And Lancaster, OH is not just one example amid a sea of prosperity. It is typical of the whole Rust Belt. Do you even know the entire region encompassing half a dozen of more states of the United States is called the Rust Belt??

whirlaway
whirlaway
6 years ago

You are stupid beyond belief. Yeah, the idea of moving must have never occurred to people, right??!! How stupid! If you knew anything, you would know that people might not be able to move, for many reasons – financial, social and others.

You don’t even know the meaning of the word “neoliberal”. If you want to insult, at least make sure you are using the right terminology!

hmk
hmk
6 years ago

Right one example proves your point. Have them move to MI there are help wanted signs everywhere. People moved from the south to the north in the 50’s and 60’s for high paying manufacturing jobs. Ask any builder here or anywhere in the country if they are having a labor shortage problem. It neoliberal like you that don’t want any changes that are the problem. Change is painful and people need to adapt to that change and not expect the govt to fix everything or make it worse as is frequently the case.

whirlaway
whirlaway
6 years ago

“No one wants to work hard”???? Tell that to the people of Lancaster, OH that are busting their butts working 2 or 3 minimum wage jobs after their manufacturing jobs were exported by private equity vultures. Tell that to the vast swathes of middle America that is reeling under Depression-era conditions. No wonder people have lost faith in both major political parties because they are dominated by neoliberals like you who screw Americans and then blame THEM for being lazy.

hmk
hmk
6 years ago

I don’t see any evidence of middle class hatred by Mish not sure where that is coming from. As far as middle class devastation is concerned it is a myth. Perhaps those who don’t want to work and are on the tits of the system are upset because they are not getting enough free stuff from the govt. Anywhere you look there are labor shortages. The problem is no one wants to work hard. Not many people are going into the skilled trades either, all well paying occupations. Jobs lost through foreign competition are supposed to be replace via workers upgrading their skills and getting a better job. The govt provides plenty of assistance for those affected by this type of job loss. Most people choose plan B collect money and not work or do both by working under the table. Creative destruction works it has in the past and will continue. Look up Milton Friedmans lecture on free trade. I think (hope) Trumps game plan is to secure a fair trade arrangement not start a trade war. I am wondering why we allowed the Chinese to screw us for all these years as well as many others.

whirlaway
whirlaway
6 years ago

Duh. If you are dollar-cost averaging, you would buy it now, just like you would have bought it 10 YEARS ago. And if you re-balance the portfolio annually,. you will adjust your asset allocation accordingly. If you are making a sell call, at least go on the record, instead of being wishy-washy about it!

whirlaway
whirlaway
6 years ago

Thanks! As far as I have seen, Mish generally avoids making market calls. But this time, his hatred for the American working class people has got him making these desperate market calls. He so desperately wants the market to fall so it can be blamed on tariffs that he doesn’t mind risking making a market call that he could easily go wrong on, at least with respect to timing.

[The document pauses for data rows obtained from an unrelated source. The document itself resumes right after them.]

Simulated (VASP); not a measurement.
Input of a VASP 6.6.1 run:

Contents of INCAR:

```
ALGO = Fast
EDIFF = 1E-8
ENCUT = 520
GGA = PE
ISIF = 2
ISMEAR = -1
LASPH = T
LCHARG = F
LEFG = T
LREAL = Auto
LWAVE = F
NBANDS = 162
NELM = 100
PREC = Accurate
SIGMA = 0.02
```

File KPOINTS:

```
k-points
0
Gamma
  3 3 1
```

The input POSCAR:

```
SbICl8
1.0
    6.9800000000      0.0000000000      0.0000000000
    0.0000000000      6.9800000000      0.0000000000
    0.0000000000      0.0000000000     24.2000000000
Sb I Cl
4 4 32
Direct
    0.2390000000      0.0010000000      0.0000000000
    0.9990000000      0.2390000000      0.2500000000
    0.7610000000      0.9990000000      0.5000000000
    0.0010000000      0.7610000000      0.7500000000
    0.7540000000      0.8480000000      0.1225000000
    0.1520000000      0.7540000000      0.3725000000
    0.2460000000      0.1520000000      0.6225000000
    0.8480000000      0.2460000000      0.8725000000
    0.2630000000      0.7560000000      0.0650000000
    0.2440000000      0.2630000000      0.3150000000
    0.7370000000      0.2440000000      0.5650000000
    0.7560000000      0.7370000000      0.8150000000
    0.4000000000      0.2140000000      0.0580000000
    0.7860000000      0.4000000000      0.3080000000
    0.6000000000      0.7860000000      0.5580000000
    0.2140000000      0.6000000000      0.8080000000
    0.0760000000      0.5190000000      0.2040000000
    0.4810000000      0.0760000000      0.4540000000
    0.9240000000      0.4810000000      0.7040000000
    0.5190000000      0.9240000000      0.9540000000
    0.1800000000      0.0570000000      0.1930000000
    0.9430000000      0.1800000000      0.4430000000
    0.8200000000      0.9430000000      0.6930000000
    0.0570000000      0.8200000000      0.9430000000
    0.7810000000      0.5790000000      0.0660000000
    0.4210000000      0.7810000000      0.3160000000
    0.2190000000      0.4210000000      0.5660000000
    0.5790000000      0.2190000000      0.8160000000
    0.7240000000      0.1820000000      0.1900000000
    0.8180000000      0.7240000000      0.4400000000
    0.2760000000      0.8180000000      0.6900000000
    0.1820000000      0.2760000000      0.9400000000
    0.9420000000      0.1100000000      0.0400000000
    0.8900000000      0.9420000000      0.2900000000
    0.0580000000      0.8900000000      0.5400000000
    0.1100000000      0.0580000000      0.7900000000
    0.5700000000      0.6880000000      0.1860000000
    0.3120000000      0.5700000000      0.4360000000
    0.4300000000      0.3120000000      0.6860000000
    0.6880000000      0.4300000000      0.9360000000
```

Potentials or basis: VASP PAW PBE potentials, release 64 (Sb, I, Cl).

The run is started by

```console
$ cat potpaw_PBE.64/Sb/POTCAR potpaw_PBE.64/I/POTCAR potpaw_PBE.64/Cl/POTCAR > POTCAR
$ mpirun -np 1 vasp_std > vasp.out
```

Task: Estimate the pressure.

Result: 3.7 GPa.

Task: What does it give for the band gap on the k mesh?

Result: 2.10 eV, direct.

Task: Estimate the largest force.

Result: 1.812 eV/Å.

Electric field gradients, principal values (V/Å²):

I recommend reading “Glass House: The 1% Economy and the Shattering of the All-American Town” by Brian Alexander, to really understand what devastation the kind of “free” trade deals that Mish and his Wall Street buddies support, has brought upon middle America.

Wagen
Wagen
6 years ago

And that is the reason why we love your blog Mish. All different thinkig libertarians are welcome here. Not just group thinking libertarians as in zerohedge.com.

Mish
Mish
6 years ago

I would like to point out that conversations like this would not occur on ZH. You would be booted and banned. But if you like the market here – by all means, buy it.

Wagen
Wagen
6 years ago

Found this on Internet:

While walking home one evening I came upon a man standing at the edge of a bridge, about to jump. “Wait!” I yelled, and ran over to see what was the matter.

“It’s this country,” he lamented. “It’s falling into ruin and there’s nothing I can do about it. I don’t want to live on this planet anymore.”

“Cheer up,” I said. “We’re all in this together. Say, are you a liberal or a conservative?”

“I’m a libertarian,” he said.

“Me too!” I exclaimed. “See, you’re not alone. Are you a free-market libertarian or a libertarian socialist?”

“Free-market libertarian,” he said.

“Same here!” I said. “Paleo-libertarian or neo-libertarian?”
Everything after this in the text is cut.